More details please. Is the drive detected in the bios? Is it a new (blank) drive? How old is machine - has it been running another o/s? Anything unusual (eg, I'd expect drive to be primary master - master on 1st IDE connector. If its not - or you've a controller card etc). If you boot from 98 boot floppy, can fdisk see the drive (this after checking bios sees it of course).
The drive is detected in bios, and it is blank, it once had Windows 2000 on it. It is also the master on the 1st IDE connector, and there is no controller card. I have booted using the 98 boot disk and have used fdisk to create a partition, thinking that this may solve the problem. Not sure what the service pack is on the installation cd, where do you find that? I am stummped.
Depends on what format you created the partion with and how large. No fat32 (ie do not select support for large hard drioves) and then dont install NT to anything bigger that 4 Gig. It will recognize and install to larger but then crash.
I know from other posts that there are one or two motherboards which use non-standard IDE controllers - so NT would need to have drivers supplied (like you would for a SCSI drive). Long shot - but could be the problem.
If this drive is larger than 8GB, NT4 will have hard time installing on it. You will need the ATAPI.SYS driver from NT SP4 when installing the OS. When running install, press F6 to select the disk and when prompted insert a disk with this driver.
If you boot from a dos disk and fdisk can see it you can use it. Just don't enable large drive support when fdisk starts and create a 4 Gig or smaller fat16 partition.
You can then convert that to NTFS during NT install if you want. Then the rest of the disk should be seen as available
in Disk Manager when NT starts up.
will help for this) - as that just allows NT to see whole drive if > 8GB. Otherwise it just sees it as an 8GB drive. Assuming all hardware is ok, this points to NT needing a driver for the IDE controller.
rdroske - you said 'If you boot from a dos disk and fdisk can see it you can use it. Just don't enable large drive support when fdisk starts and create a 4 Gig or smaller fat16 partition' - I say again fdisk can't create 4GB fat16 partition (only NT install can - and its not useable by anything else - really just a device to allow 4GB NTFS boot partition).

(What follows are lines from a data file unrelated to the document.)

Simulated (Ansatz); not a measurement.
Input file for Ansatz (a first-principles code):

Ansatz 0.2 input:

fdisk is part of dos (whether win9x/ME or earlier). It will only be able to work if dos has drivers for the drive controller and the drive. NT is a completely different o/s (ableit M$ as well) - so if fdisk can see it, that's no guarantee NT can too.
I never said fdisk could create a 4 gig partition. Just said NT couldn't use one bigger.
I put NT on 2 gig partitions anyways so it works for me.
Also with a 98 boot disk and fdisk I have fdisked and formatted partitions on servers with RAID controllers from DOS (let alone a single IDE drive).
I have a server I've been meaning to rebuild so I will do it now. Its an older dell with a perc 2 RAID controller with 5 8 gig disks.
I will recreate the container as one RAID 5 40+ gig with a scrub. Then boot from a 98 boot disk, create and format the a 2 Gig partition and run WINNT from the CD. I guarantee it will see and copy files to the disk.
I have seen some cases where even after NT initially copies the files it will blue screen with inaccessible boot device after the restart.
In those cases I have just had to go through the "create boot disk" install method.